I went mountain biking in the Laurentians yesterday. You should see my legs. I look like I was attacked by a pack of wild rocks, which in a way I was. Silly me, I thought because I bike up the mountain almost every other day, because I bike back and forth to school, because I drag my daughter up hills and valleys, through tunnels and underpasses, bike paths and highways, that I was ready for it.That and the guy who signed me up was really cute. Sigh.

The event is organised by the bikeshop/retail outfit called Yeti on Fairmount and St-Laurent. I wandered in there to buy my daughter the small Winnebago that I have now attached to the back of my bicycle, in which she can read, nap, snack, look out the window and basically do everything but check her e-mail. Somewhere between wandering in there just to look, and spending 300$ on a nylon suite-on-wheels, I signed up for Yeti Mountain Wednesdays.

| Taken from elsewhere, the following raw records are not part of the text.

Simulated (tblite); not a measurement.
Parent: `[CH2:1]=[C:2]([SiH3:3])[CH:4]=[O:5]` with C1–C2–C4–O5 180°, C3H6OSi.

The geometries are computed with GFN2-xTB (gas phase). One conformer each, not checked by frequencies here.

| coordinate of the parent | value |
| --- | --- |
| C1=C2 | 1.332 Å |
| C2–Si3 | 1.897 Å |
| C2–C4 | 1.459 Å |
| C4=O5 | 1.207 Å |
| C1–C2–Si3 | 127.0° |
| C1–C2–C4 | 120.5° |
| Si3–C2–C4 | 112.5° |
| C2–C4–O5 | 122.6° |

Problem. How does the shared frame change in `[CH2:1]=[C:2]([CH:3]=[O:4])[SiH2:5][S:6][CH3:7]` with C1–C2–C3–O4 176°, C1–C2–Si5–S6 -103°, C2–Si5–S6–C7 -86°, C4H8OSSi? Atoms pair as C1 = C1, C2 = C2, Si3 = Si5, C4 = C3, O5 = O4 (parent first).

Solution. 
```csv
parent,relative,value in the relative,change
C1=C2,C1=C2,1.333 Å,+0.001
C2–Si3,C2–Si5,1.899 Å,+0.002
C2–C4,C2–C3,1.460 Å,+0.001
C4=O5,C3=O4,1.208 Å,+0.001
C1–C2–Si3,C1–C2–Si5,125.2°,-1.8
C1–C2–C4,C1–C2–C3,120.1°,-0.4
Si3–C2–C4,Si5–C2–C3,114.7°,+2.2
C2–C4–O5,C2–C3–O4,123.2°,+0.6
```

When I arrived, there were already a small pack of beautiful men with rock-hard butts standing around the storefront in multi-colored, skin-tight spandex outfits. For the most part, they were all were wearing nylon backpacks with plastic tubes sticking out of them, water-delivery-apparati that reminded me of a portable hookah. In between sentences, their owners sucked reflectively on the spout hanging lightly over one shoulder.

I was wearing shorts and a baggy grey t-shirt, and I had forgotten to bring a backpack so I was carrying my water bottle in my purse, which I intended to wear all the way up Mt.Difficult, or wherever it was we were going. There was only one other girl, and because she looked muscled and at ease, I avoided her.

I got a ride with two boys in their late twenties, brothers named Naim and Chris. They were both going for the first time, and they were bilingual, highly energetic types, with big smiles. Naim was the elder brother, and he liked to quiz. For example: how much liquid does the human body sweat out in an hour of exercise? Answer: 1 litre. How many litres of blood do we have in our entire body? Answer: five to six.How many minutes can the heart do without oxygen before there is irreparable muscle damage? Answer: about five minutes. Naim, a computer programmer, is one of those people who believe in logic, in empiricism. When I asked him how old he thought I was, he looked straight at the road ahead and said: "Well, logically, you are either over thirty or under. If you are under thirty, you are either under 25 or over. Which means I have a 50/50 chance of getting it right." He guessed wrong.

We drove at 140km/h down the 15 to a town called Prevost, which as far as I could see, consisted of farmland, two frites restaurants, a bar called "le bar village", a gas station, and a giant mountain. The boys from the store were already there, milling about on their bikes like a school of slogan-covered fish. There were comparing vehicles, and the merits of the new prototype, the "Da Vinci" versus the Quasar, Huffy, Mongoose, and Razor's of the world. The bikes had these two pushy-thingies, prongs or forks with shocks in them to absorb, say, falling, rocks, roots, gravity, and the weight of an entire human being. Of course me and my bike, ( nickname: the "nobrakey") a shitty, rusty, beaten, no-name green bike, fit right in.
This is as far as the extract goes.